Non-harming – ahiṃsā

Day 15 – Yoga Challenge
Today one our yogis impulsively swatted a fly that was hovering around the shrine during practice. The practice of ahimsa, not only teaches us to be compassionate, forgiving and tolerant of all beings. Yogis can also work towards attaining peace both inner and socially through the wider practice of ahimsa (non-harming action). We can be actively involved in environmental concerns, helping animals in need, and attending to members of society who need our help. Equally, if we transgress and cause inadvertent harm we can take responsibility for our actions by generating a field of deep loving compassion.

NZ Yoga Centre - AOTEAROA


 Ahiṃsā and Karma

Each action, especially those that cause harm and injury, have a karmic effect that  can psychologically damage both the instigator and the recipient. 

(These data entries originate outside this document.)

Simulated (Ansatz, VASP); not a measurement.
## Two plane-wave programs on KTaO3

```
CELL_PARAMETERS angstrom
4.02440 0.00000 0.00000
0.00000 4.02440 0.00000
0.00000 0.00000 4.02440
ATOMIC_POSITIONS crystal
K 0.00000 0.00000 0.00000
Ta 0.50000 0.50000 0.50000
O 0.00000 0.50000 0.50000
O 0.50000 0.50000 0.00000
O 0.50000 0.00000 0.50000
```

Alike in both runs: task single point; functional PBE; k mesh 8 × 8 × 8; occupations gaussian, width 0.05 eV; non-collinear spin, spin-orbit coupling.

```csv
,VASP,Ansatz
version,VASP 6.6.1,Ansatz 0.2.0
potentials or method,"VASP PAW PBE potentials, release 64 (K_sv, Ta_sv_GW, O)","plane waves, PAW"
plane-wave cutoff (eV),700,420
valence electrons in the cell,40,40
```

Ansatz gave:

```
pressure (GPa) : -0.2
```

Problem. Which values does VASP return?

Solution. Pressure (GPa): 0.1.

Ahiṃsā means that we refrain from inflicting harm on all living beings, be it through negligence, ignorance, or even wilful intention. We stay vigilant of our dominant urges, taking full responsibility for our actions and their outcomes.

Inflicting harm, or engaging in violent acts are never adequate solutions for any difficult or challenging situation. The practice of ahiṃsā means gaining mastery over our base impulses, and controlling the use of force through humble and gentle means. As Gandhi explains:

“Nonviolence is the law of our species as violence is the law of the brute. The spirit lies dormant in the brute and he knows no law but that of physical might. The dignity of humans requires obedience to a higher law-to the strength of the spirit.”